As the hormones begin the transformation of the body, mind and emotions, attraction finally kicks in. We become aware of our attractions as having a purpose. Each individual goes through a similar yet unique experience of discovering what those attractions are. It is the beginning of self-realization about sexuality and sexual identity. For some it is confusing, for others it is an ah-ha moment of clarity.
Acceptance of our sexual identity is influence by a number of factors: family influence, religious influence, societal influence(peers, work, school) and cultural influence(national or regional). How these play off of each other will determine how an individual will react to their attractions and even their sexual identities. If they find support in enough influences, people accept their identity and have a healthy attitude about it. If they find opposition, many will fight their attractions or even deny them out right and seek to have a sexual identity that does not match their attractions.

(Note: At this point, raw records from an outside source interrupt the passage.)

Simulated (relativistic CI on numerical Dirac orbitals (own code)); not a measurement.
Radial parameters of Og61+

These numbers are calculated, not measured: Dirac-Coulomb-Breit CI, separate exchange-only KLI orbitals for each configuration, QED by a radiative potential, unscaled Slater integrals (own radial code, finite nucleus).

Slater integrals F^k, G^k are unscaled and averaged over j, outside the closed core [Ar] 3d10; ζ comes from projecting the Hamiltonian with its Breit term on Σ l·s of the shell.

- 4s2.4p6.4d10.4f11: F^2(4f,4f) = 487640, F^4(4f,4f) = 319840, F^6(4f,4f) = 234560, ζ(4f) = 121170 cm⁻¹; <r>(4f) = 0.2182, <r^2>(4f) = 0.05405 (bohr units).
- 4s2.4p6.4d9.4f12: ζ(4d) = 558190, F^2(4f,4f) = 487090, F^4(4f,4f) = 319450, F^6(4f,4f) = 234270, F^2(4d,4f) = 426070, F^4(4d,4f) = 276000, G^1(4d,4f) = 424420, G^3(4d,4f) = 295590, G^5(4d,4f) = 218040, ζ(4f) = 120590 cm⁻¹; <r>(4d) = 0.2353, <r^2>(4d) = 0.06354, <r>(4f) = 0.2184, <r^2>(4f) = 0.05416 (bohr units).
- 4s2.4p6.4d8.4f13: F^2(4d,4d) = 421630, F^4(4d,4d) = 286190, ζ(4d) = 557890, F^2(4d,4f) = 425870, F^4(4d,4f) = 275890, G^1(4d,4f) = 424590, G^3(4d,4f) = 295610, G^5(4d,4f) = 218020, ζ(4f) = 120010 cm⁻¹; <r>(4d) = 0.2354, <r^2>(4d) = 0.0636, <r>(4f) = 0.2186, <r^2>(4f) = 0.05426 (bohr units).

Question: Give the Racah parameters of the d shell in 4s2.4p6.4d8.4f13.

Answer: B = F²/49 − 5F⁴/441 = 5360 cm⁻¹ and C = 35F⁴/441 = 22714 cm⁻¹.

When we fight our attractions, usually it is because of fear of disapproval. Negative emotions often become associated with particular identities leading to shame, guilt, fear, embarrassment, depression and others. Without a support system to help, people can spiral into unhealthy behaviors, choices and even violence. So far, there is no real way to change attractions. We simply don’t know how they are formed or when. Any claim to having changed an attraction has so far been proven false. Too much effort to the attempt can cause severe harm to a person’s psyche and is not approved by mental health professionals.